Many newbies that haven’t made a penny want to get into affiliate marketing because it’s quick, easy and the overheads are low.

They are… providing you already have money to invest and you know what you’re doing. I truth, most affiliate marketers have neither of those things and blow through their advertising budget in a week, thus abandoning their “My journey to a million bucks a week” forum thread and never being heard of again.

Scaling Your Business

So, where did we leave off last time? Oh yeah, you have a skill and you’ve found a profitable application of it.

If you’re here, chances are you’re spending a god-awful amount of hours working. You’re freelancing, building stuff or networking. Those are all hour-intense, and there’s little passive income.

When you get to this point, you can think about two things:

  1. Higher ticket services.
  2. Building out some sort of infrastructure to deal with it all.

Reminder: You can’t skip to this bit. You’re not Trump or Branson. If you try and skip the “getting the skill” bit or “getting the customers” bit, you’re going to have a bad time. I’ve seen so many people try and start content mills, blog empires and affiliate marketing enterprises by hiring out all of the work from the start. Hell, I’ve worked for a ton of them.

If you don’t know what you’re doing and you don’t know how to provide a service, you shouldn’t be thinking about how you’re going to turn that into an empire. Forget Tim Ferriss and other unicorn riders. It’s a lie.

Alright, I’ll stop lecturing like a grandpa.

At this point, you’ve built a business using some skills and you understand the market. This is crucial because it’s your USP. It will come. Even if you’re a freelancer, you’ll find that people come back to you for certain reasons. If you’re writing books, some will be winners and some will be losers.

Here’s where you specify and drive the price up or pivot to something more profitable. The bonus: more money. The problem: you’ll need new skills and to think about things differently.

For instance, stop with the hundreds of projects. Stop taking on clients for lower money because you’re worried about overhead. Stop leaving everything to the last minute. Think as though your output is an assembly line at Walmart or something. That’s how professional you have to be. Robot-like.

This is the secret to the profitable business things.

Finally… Easy Businesses

Stuff like niche websites, passive income and asset building are not what you should start with.

Actually, niche sites are good for certain things… but they’re not a business on their own. It’s the same with the average asset.

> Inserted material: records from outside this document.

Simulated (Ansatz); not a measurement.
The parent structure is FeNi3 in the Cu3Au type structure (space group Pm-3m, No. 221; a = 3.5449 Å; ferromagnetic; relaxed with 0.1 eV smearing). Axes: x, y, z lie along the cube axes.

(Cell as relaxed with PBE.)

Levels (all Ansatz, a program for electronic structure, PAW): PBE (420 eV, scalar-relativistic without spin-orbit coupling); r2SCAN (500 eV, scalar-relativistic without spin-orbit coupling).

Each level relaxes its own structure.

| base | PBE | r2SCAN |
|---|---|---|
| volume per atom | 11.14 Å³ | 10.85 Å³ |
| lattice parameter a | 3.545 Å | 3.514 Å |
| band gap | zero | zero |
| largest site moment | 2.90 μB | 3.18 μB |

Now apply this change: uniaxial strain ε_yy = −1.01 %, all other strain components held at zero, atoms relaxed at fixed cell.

These things are what you do to diversify after you know what you’re doing. There’s no sense in hiring a writer to write you niche blog posts when you don’t know what goes into SEO. There’s no point in buying gold if you can’t afford your grocery bill.

Lecture, once again over.

If you’ve gotten to the stage where your business is chugging along, you make a comfortable living and you’re bored out of your mind, then you can start diversifying. By all means, build websites, push money into buying traffic to those websites and do all those things that are now easy, quick and profitable because you can throw money into them and you know what you’re doing.

Final Thoughts

The above is a blueprint for how your business will probably progress. It could probably be boiled down to a couple of sentences though: find your skill, apply your skill, scale your skill and then diversify your skills. Avoid temptations along the way.

It sounds a lot less glamorous than “Write an ebook and live off the passive income profits” but it works. It also provides a framework where you’ll avoid time wasting and moving aimlessly from one thing to the next hoping to strike gold. There’s a progression.